Defining and Describing Community-Engaged Scholarship for Promotion and Tenure

Event details

Tenure track can be a daunting road for scholars who practice engaged research methods. Traditional Promotion and Tenure (P&T) policies often do not adequately recognize or value community-engaged scholarship (CES) as an essential aspect of academic work. Recognition of relationship-building, a core characteristic of CES, is lacking in traditional P&T policies. CES centers community knowledge, yet traditional academic measures often exclude diverse epistemologies. 

In this workshop, participants will learn how to define and describe their community-engaged scholarship for P&T using three characterizations: outputs, outcomes and processes. In doing so, they will better their chances at having CES understood and valued across their portfolio.  

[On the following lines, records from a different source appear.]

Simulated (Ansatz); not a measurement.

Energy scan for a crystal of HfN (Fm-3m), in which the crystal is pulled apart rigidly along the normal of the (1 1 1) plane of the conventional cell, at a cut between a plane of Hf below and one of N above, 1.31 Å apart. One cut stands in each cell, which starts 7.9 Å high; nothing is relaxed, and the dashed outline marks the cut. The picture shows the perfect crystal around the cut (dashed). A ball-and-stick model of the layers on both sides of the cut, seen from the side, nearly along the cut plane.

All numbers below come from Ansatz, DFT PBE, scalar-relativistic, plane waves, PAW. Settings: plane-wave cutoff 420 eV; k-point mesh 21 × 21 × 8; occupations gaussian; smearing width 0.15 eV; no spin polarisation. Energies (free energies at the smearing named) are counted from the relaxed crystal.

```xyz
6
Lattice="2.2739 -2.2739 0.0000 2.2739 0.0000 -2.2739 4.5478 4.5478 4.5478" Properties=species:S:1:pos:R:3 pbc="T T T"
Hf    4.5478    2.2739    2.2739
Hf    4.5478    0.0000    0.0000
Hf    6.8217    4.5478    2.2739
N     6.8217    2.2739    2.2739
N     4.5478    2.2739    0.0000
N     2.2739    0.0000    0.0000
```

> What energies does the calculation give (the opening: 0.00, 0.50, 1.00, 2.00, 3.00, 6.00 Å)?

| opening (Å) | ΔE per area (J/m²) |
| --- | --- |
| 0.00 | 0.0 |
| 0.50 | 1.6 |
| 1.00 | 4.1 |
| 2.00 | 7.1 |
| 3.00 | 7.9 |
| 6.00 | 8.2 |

Date: Tuesday, May 21, 2024
Time: 10:00 am to 11:30 am
Location: Online via Zoom
Cost: Free

Learning Objectives

  1. Describe key characteristics and values of community-engaged scholarship that distinguish it from other forms of public serving scholarship
  2. Identify measures for describing community-engaged scholarship so that others can understand the outputs, outcomes, and processes required for high quality scholarship
  3. Develop their own narrative template for communicating their scholarship for faculty recognition and rewards

Speaker

Emily M. Janke, PhD, has served as the inaugural director of the Institute for Community & Economic Engagement since 2010 at the University of North Carolina at Greensboro. She is a tenured full professor in the Peace and Conflict Studies department where she contributes to its community-engaged scholarship through teaching, research, and service. As a scholar-administrator, Emily has advanced practice and scholarship in the areas of interdisciplinary and transdisciplinary scholarship with diverse and inclusive teams; the equitable treatment of community-engaged scholarship in workload, hiring, and promotion and tenure policy and practices; strategic efforts to track and monitor community engagement and public service within and across institutions; pluralistic and open scholarly communications; resident-level community boards to support respectful institutional engagement; and the use of restorative practices in interpersonal, intergroup, and organizational culture.

Emily is a senior advisor for Community Engagement at the American Council on Education and the Carnegie Foundation, and is co-chair of the 2026 Carnegie Community Engagement Classification Revision Committee. She was inducted into the Academy of Community Engagement Scholars in 2021 and was a senior fellow for Duke University’s Office of Civic and Community Engagement in the Office of Durham and Community Affairs.  She has been honored to receive the Barbara A. Holland Scholar-Administrator Award given by the Coalition of Urban and Metropolitan Universities, the Civic Engagement Professional of the Year Award given by the North Carolina Campus Compact, the Early Career Researcher award and the Dissertation Award given by the International Association for Research on Service-Learning and Community Engagement, and the John Saltmarsh Award for Emerging Leaders in Civic Engagement given by American Association of State Colleges and Universities’ American Democracy Project. She is a co-author of Collaboratory®, a publicly searchable, online database of community engagement activities within and across institutions of higher education. She has served on the Carnegie Foundation’s Community Engagement Elective Classification National Advisory Council since 2014 and is on the editorial boards of the Michigan Journal of Community Service Learning, the Metropolitan Universities Journal, and the Journal of Higher Education Outreach and Engagement. She enjoys collaborating with a variety of scholars (inclusively defined) to re-imagine the future of community engagement in higher education so that it is more inclusive, impactful, restorative, and just.

Event Organizers

This event is organized by “Partnering in Research” (PiR), a collaborative venture between the Knowledge Exchange Unit of UBC’s Vice President Research and Innovation, and the Office of Community Engagement under the Vice President External Relations.